Effective Parenting

Posted on Wednesday, March 27 2019 in Queensville Lifestyle

Effective Parenting

Being a parent is hard. It’s simultaneously the most rewarding and thankless job on the planet. It’s a role we will have for the rest of our lives, and no matter what personal accomplishments we achieve in life, nothing else will ever be as important. If you’ve ever questioned your ability to perform effective parenting, we’re here to say that you are not alone. Here are a couple of common parenting experiences we all go through.

 

Am I too Strict or Easy Going?

This is a question we all ask ourselves at multiple points throughout our parenting experience. Part of being a parent is the constant sense of doubt and worry that you might be approaching discipline from the wrong angle. This stems from the overwhelming love we have for our children. We want to provide them with exactly the right circumstances in which they can thrive and be happy. Some of us feel that personal success will follow happiness, and others feel happiness will instead follow success. This consideration produces extremes of parents who feel they should never say “no” and other times it creates parents who are overly strict.

Like most things in life, what is usually required is moderation. Addressing bad behaviour with calm and understanding then directly reaffirming your relationship with your child using love and affection is almost always a good strategy. Don’t beat yourself up too much. Feeling guilty about your frustrated outbursts or occasionally letting bad behaviour slide can eat you up if you let it. Just forgive yourself and then apologize to your family. What’s more important is remaining strong and confident in your decisions so that you can always be the stalwart parent.

When in doubt just remember that parenting isn’t a dictatorship (for either side of the parent-child equation), it’s a constant balancing act of compromise and understanding.

 

Am I Making Mistakes at Every Turn?

Having the massively important responsibility of being a parent is a lot for anyone to bear on their shoulders. What hangs in the balance (it often feels like) is nothing less than the complete and total well-being and happiness of your child. Almost every parent feels as though their mistakes (and remember - to err is human), are doing irrevocable psychological damage to their child. The truth lies somewhere in the middle. No matter what you do, you will be the single largest influence on your child’s life. You are a fallible, vulnerable human being and you are going to make mistakes along the road of parenthood.

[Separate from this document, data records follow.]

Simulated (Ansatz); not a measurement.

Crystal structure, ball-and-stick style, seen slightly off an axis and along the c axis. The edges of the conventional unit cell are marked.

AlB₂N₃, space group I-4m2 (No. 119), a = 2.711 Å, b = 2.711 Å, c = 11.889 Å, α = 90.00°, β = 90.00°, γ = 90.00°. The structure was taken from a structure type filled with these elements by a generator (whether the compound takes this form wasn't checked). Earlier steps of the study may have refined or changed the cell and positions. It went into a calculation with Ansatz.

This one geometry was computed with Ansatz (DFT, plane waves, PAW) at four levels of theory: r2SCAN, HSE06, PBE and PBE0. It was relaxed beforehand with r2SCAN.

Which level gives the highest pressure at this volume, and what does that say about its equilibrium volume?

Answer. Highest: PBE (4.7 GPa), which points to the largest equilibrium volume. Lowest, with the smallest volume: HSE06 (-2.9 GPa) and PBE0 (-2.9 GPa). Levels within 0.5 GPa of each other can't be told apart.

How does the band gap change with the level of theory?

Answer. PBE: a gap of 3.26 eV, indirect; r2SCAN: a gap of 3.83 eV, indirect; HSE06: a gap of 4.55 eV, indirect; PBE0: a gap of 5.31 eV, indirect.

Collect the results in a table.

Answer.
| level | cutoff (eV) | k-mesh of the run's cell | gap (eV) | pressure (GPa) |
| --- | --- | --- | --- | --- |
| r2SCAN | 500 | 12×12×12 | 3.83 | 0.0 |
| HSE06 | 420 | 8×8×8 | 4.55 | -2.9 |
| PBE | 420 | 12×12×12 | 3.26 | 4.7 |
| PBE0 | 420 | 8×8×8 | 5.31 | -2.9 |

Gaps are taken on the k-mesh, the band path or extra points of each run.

Think back to your own parents. It’s likely that your desire to make absolutely zero mistakes with your own kids stems from whatever influence your parents had on you. Sometimes this influence is mild, and sometimes it’s severe. We all have our own road to haul, and no two people’s experiences in life are the same. However, this desire we have to avoid the mistakes of our parents is a story as old as time. It’s impossible to avoid making mistakes. What you can have power over, instead, is examining your parenting with openness and honesty and admitting to when you have made a mistake.

There is no error that love and humility cannot overcome.

 

You are Not Alone

All of the anxieties and concerns you have over your parenting is completely normal. It’s to be expected when you consider how much we all love our kids. The more important something is to us, the more we desire to perform that role to perfection. Just remember that no one is perfect, mistakes will happen, and the challenges of parenting constantly evolve as your child grows. Some problems are forgotten as new ones crop up.

The most important thing you can do is perpetuate the virtues of kindness and compassion, and lead by example. Always look at yourself honestly and freely admit to yourself that you are capable of making mistakes. You might think that having to constantly improve yourself is an enormously taxing ordeal but just remember - that’s what your child does every day as they go through the very singular experience of growing up.